The Unknown God in Athens
After fruitful work in Philippi, Thessalonica, and Berea, Paul left Luke in Philippi, and Timothy and Silas in Berea, then Paul travelled on alone to Athens (Acts 17:14-15). As Paul was hanging out in Athens waiting for his disciples to meet him, his spirit was provoked by the Holy Spirit concerning all the statues of idols he saw in Athens. Therefore he began going to the local synagogue to reason with the Jews, and then he would go into the market place to reason with the Gentiles. The leading Greek philosophers of the day were Epicurean and Stoic. These philosophers were always ready to hear something new, so they invited Paul to come to their regular meeting place for Athens’ favorite sport, “debate club” at the Areopagus. In Greek that meant the Rock of Ares (a Greek god). Later, this hill was called Mars Hill. The Roman author Petronius wrote that “It’s easier to find a god in Athens than a man.” That’s how many different statues and idols they had—one for every occasion, vocation, and pursuit of man; and just in case they missed one, they erected a statue to an unknown god. That struck Paul’s fancy so he used it in his address to the philosophers on Mars Hill. In Acts 17:23, Paul told them that the unknown god that they worshipped in ignorance was really the one and only God who created all things, and is all powerful.
Paul proceeded to tell the Athenians how to know the unknown God:
- Recognize that God is the beginning of all things. Everything that is has its beginning in Him.
- Recognize who God is—Creator, Ruler, Sustainer, Revealer
- Recognize what God has said. We should all repent because judgment is coming. Jesus is the man God has appointed having furnished proof by raising Him from the dead.

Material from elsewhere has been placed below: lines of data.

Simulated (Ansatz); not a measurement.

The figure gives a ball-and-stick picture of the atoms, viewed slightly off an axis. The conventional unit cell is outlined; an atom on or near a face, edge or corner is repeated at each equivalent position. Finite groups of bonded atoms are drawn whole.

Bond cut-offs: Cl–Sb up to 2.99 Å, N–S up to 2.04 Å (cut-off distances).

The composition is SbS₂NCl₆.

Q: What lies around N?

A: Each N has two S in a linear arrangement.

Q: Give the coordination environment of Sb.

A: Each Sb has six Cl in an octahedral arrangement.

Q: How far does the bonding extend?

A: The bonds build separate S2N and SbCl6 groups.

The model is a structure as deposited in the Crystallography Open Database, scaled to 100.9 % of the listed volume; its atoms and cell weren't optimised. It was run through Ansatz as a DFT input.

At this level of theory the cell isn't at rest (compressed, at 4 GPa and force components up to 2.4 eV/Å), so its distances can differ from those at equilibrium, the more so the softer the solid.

They listened to Paul respectfully until he mentioned the resurrection, and then many in the crowd shouted him down. The Areopagus was the last place you would think that Paul would get any conversions because of the arrogance of those philosophers, but amazingly several people believed, and among them were two very important Athenians. Dionysius was a member of the council, and church tradition tells us that he became the first Bishop of the Church of Athens. Amazing what God can do while we wait around for friends.
In Weakness and in Fear and Much Trembling
Corinth was an important port city on the isthmus of Greece. It was a land bridge of 4 miles separating the Aegean Sea from the Adriatic Sea. Corinth had a harbor on each side. Ships could travel an extra 200 miles around the tip of Greece or they could dock at Corinth. Therefore there were many sailors and merchants and people from both Asia and Europe in Corinth. It was an international city of much activity. Think San Francisco or New Orleans in its peak. Archaeologists have uncovered the famous Temple of Aphrodite (the love goddess), which boasted of 1,000 prostitutes. Of course they called them priestesses. Morally, Corinth was a wasteland. People in the first century coined a phrase in Greek, “korinthiazo” which meant to act the Corinthian, which is to say to be a debauched fornicator. Into this wild and wooly town, about 51 AD, Paul ventured alone.
Later, in his Letter to the Church of Corinth, Paul reminded them that when he first came into the town, he was scared to death. His point was that since he came in “weakness and in fear and much trembling”, they could be sure that the gospel they believed was delivered by the Holy Spirit, and their faith rested on the power of God and not Paul. Think back about what Paul had been through—in Philippi he started a riot and was beaten and thrown in prison, in Thessalonica he was persecuted and threatened, in Berea he was run out of town, and in Athens he was mocked and shouted down. Now he walked into Corinth with no money, no help, and knew no one there. Fortunately, he hooked up with a Christian couple who also were foreign to the area, and together they made a living making tents. On the Sabbath, they would go to the synagogue there and reason with the Jews from the Scriptures. Finally, Silas and Timothy showed up with some support money, and Paul could devote himself completely to preaching the gospel. In Acts 18:6, a fierce resistance against Paul and his message threatened to harm them. In Acts 18:12, the Jewish religious leaders rose up to arrest Paul and brought him to trial before Governor Gallio.
Do not be Afraid…for I am with You
Even before his arrest in Corinth, Paul was scared so God gave him a vision in which He assured Paul that God had a lot of work for Paul to do there, and God would bless his efforts. This was one of six visions that Paul received as recorded in Acts, all coming at crucial points in his ministry. God gave him four reasons to fear not and continue:
- a direct command, 2. God is with you helping you, 3. God will protect you, and 4. God had many people in that city who would believe in Jesus. From this we can derive that many people belong to the Lord who are not yet saved, and they will not be saved until they hear the gospel. Therefore God sends His spokespersons out to them with the message. Paul stayed in Corinth for 18 months preaching and teaching. In the last scene recorded about his stay there, we have quite the comedy about how God came through providentially for Paul (Acts 18:12-17). Paul’s accusers brought him before the Governor who said to them—this is not about a crime, it is nonsense about your religious stuff, so the governor turned away while the people there proceeded to beat up Paul’s accusers for wasting their time. God has a sense of humor.